The name Jew, ᾿Ιουδαῖος, is probably not used without allusion to its etymological meaning: Jehoudah, the praised one. The preposition ἐπί, which enters into the composition of the verb, converts this name into a real title. But Israel possesses more than a glorious name; it has in its hands a real gift: the law. Here is a manifest sign of the divine favor on which it may consequently rest. Finally, this token of special favor makes God its God, to the exclusion of all other nations. It has therefore whereof to glory in God. To the gradation of the three substantives: Jew, law, God, that of the three verbs perfectly corresponds: to call oneself, to rest, to glory.

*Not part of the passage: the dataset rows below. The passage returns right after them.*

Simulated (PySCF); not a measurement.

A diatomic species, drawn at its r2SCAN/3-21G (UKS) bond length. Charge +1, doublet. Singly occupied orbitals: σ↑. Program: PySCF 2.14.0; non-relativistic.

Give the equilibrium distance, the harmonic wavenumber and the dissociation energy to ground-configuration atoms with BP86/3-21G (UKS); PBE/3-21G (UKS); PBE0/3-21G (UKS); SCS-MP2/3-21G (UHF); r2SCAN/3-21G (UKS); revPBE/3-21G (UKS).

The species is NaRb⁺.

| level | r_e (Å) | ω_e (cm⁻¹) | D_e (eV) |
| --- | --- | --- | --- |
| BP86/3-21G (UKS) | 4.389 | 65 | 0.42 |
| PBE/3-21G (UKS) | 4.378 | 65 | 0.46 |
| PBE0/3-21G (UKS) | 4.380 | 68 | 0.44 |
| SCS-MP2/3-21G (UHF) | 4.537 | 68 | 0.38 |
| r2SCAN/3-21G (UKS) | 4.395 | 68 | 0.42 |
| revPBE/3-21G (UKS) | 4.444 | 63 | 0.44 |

Hence there result (Romans 2:18) two capabilities which distinguished the Jew from every other man. He knows God's will, and so succeeds in discerning what to others is confused. One is always entitled to be proud of knowing; but when that knowing is of the will, that is to say, the absolute and perfect will which ordains all, and judges of all sovereignly, such a knowledge is an incomparable advantage. By this knowledge of the divine will the Jew can discern and appreciate (δοκιμάζειν) the most delicate shades of the moral life Τὰ διαφέροντα might signify the things that are better (meliora probare), from the meaning of surpass, which is often that of the verb διαφέρειν. But here it is better to translate: the things that differ (from the sense of differing, which is also that of διαφέρειν); for the apostle seems to be alluding to those discussions of legal casuistry in which the Jewish schools excelled, as when the two eminent doctors Hillel and Schammai gravely debated the question, whether it was lawful to eat an egg laid by a hen on the Sabbath day.

The last words of the verse: instructed out of the law, indicate the source of that higher faculty of appreciation. The term κατηχούμενος, from κατηχεῖδθαι, to be penetrated by a sound, makes each Jew law personified.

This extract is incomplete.